This kind of vandalism is not confined to Jerusalem, Bnei Brak and other locations with a large Haredi population. According to data collected by attorney Revital Hovel for the Israel Women’s Network, this year alone dozens of women’s images were blotted out from signs around the country, and those are just the cases that were reported in the media. Just recently, a billboard with the face of Olympic gymnast Linoy Ashram was vandalized. In another incident this month, actress Yael Bar-Zohar was preemptively removed from an ad campaign in what appears to be a cowardly act of self-censorship – also a very common occurrence in areas prone to such vandalism.

Israel is not Afghanistan and the Haredim are not the Taliban. But as Hilo Glazer’s investigation in Friday’s Haaretz Magazine revealed, extremist conservative groups in Israel also wish to set women’s status back hundreds of years. The exclusion and separation that were once confined to a small Haredi group, where even the images of female cabinet ministers are unhesitatingly erased from photos of the government’s swearing-in, are spilling over into shared public spaces.

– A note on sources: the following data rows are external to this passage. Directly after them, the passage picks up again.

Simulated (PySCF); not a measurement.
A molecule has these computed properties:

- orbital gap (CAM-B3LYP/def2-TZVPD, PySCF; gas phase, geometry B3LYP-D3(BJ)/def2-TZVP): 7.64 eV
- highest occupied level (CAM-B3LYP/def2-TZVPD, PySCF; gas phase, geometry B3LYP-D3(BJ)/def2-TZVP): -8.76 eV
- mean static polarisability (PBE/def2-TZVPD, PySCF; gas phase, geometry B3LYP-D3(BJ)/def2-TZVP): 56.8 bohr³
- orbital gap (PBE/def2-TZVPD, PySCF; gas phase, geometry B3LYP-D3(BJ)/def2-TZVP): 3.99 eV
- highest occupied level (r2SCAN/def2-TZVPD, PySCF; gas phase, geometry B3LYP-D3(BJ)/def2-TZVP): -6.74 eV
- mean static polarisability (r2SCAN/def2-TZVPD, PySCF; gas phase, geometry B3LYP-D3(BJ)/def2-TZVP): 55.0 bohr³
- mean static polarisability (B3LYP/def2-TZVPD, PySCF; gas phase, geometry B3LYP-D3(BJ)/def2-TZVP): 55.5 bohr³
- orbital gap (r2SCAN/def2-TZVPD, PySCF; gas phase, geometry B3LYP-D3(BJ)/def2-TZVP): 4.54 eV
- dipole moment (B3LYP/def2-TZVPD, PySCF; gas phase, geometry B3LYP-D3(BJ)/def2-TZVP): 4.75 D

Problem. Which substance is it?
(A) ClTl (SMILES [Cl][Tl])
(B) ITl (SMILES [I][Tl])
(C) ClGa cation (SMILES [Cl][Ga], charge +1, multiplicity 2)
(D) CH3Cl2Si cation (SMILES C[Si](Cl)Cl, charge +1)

In fact, the government itself often lends a hand to instances of exclusion and separation, and to the vandalizing of signs – through the absence of law enforcement. It’s enough to read the minutes of the Committee for the Advancement of Women’s Status to see how little the police care about the erasure of women. At a December session concerning the vandalizing of another ad campaign, Dmitry Hananblum, representing the police investigations unit, said that out of 25 cases opened in the past three years, only one was forwarded to the State Prosecutor’s Office. Why were the other 24 cases closed, committee chairman Oded Forer asked, to which he received the wonderful answer: “It’s hard for me to know.” Attorney Hovel received a similar response: “It is not possible to generate the requested segmentation via the computerized systems,” the police said. Just like those old “Little Britain” comedy sketches where the computer keeps saying “no.”

At the hearing, MK Yulia Malilnovsky-Kunin of Yisrael Beitenu summed it up well: “This was two meters from here, in Kiryat Hamemshala, and it’s as if no one even cares.” Not “as if,” Yulia. Those who are appalled by the erasure of women’s images from street signs in faraway Muslim countries, but remain indifferent when the same thing happens in Israel, really do not care about women or their status.